Friday, 26 March 2010

Peanut Butter and Nutella Cookies

I recently made cookies for the first time; I usually make biscuits and a rather leaden shortbread. Anyway, I amalgamated a number of recipes in order to bake some peanut butter and nutella cookies. They worked out so well that when I offered them to my colleagues at work, they were all begging for the recipe. The best thing about this recipe for peanut butter and nutella cookies is that you don’t need a weighing scale. Also, don’t be put off by the name; the resulting cookies have a subtle flavour which tastes more of orange, nuts and caramel. Here it is in all its glory. It’s a rough recipe so don’t feel that you have to stick with it exactly and if you discover any ways to improve it then please leave a comment!

You will need:
Approximately 100g of butter – I didn’t have weighing scales so I used just under half of a 225g pack of butter
One cup of caster sugar – a small coffee cup should do (not a mug)
3 tablespoons of nutella
One orange with the skin on
2 tablespoons of peanut butter (crunchy or smooth, you’re call)
One egg
At least half a pack of plain flour
1 teaspoon of baking powder

• Mix together in a large bowl the caster sugar, butter, nutella and peanut butter. You can use a wooden spoon and your muscles or a whisk. I just used a spoon and it was fine (and I’m a small woman).
• Once you have a smooth mixture, grate in the skin of the orange. Mix some more.
• Whisk the whole egg.
• Add half the egg to the main mixture. Add about one cup of plain flour (sieved) with one teaspoon of baking powder.
• Mix until smooth.
• Add the rest of the egg and more sieved flour as necessary. The flour doesn’t have to be measured exactly. Just keep adding small amounts of flour until you have a firm, smooth dough which isn’t too sticky.
• Cover the mixture and refrigerate for 30 minutes.
• Take out the mixture and shape into 1 inch dough balls. Place them on a plate. Put topping on them. I put half an almond on some and a lump of chocolate on some (just normal Cadburys chocolate).
• Refrigerate the uncooked cookies for another 15 minutes. You don’t have to put the dough in the fridge but if you want soft, chewy cookies; I’d advise doing it. If you don’t refrigerate them then you will get a more crisp biscuit.
• Preheat the oven to 180C.
• Place the cookies on baking paper – do not grease it.
• Put them in the over for about 15 minutes but check them regularly. You are aiming for them to be gently baked on the outside and slightly soft inside.
• Let them cool and store them in an airtight container.

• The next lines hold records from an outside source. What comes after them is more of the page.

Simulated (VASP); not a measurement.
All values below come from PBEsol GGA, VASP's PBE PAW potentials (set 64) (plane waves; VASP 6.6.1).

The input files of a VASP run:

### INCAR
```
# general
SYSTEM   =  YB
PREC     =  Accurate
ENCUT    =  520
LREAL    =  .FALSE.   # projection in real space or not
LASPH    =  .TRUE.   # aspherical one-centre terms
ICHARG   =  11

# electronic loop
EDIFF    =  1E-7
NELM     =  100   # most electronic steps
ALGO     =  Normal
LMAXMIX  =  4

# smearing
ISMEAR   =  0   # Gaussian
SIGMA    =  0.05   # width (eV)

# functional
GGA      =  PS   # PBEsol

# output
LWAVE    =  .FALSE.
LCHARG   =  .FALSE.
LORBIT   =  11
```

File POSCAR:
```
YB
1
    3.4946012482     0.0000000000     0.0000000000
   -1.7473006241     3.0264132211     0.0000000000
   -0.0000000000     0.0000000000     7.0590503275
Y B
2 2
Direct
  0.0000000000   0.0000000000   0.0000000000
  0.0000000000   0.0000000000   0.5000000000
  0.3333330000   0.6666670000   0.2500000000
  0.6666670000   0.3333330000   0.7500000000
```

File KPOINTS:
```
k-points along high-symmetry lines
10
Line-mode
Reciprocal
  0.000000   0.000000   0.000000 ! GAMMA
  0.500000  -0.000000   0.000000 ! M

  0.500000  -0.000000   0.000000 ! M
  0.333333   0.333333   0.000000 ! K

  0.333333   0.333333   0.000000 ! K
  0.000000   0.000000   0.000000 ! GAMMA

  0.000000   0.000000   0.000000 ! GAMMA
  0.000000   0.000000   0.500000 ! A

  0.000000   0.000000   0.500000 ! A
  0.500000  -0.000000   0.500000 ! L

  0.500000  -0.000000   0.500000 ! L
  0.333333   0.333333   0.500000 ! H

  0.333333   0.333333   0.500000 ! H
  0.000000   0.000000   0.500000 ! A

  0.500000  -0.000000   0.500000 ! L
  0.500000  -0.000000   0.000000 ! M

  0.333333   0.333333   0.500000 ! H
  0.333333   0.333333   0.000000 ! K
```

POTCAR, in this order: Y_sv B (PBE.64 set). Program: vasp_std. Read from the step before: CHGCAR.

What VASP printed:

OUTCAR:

This is a great recipe because you can play with it. I am adding nutmeg to my next batch!

1 comment:

  1. Thanks for this recipe - it sounds delicious and I am an avid fan of peanut butter so it is just what the doctor ordered! Do you make those gorgeous ear-rings on the right of your article? You are a multi-talented person! I shall definitely be having a look at your jewellery site.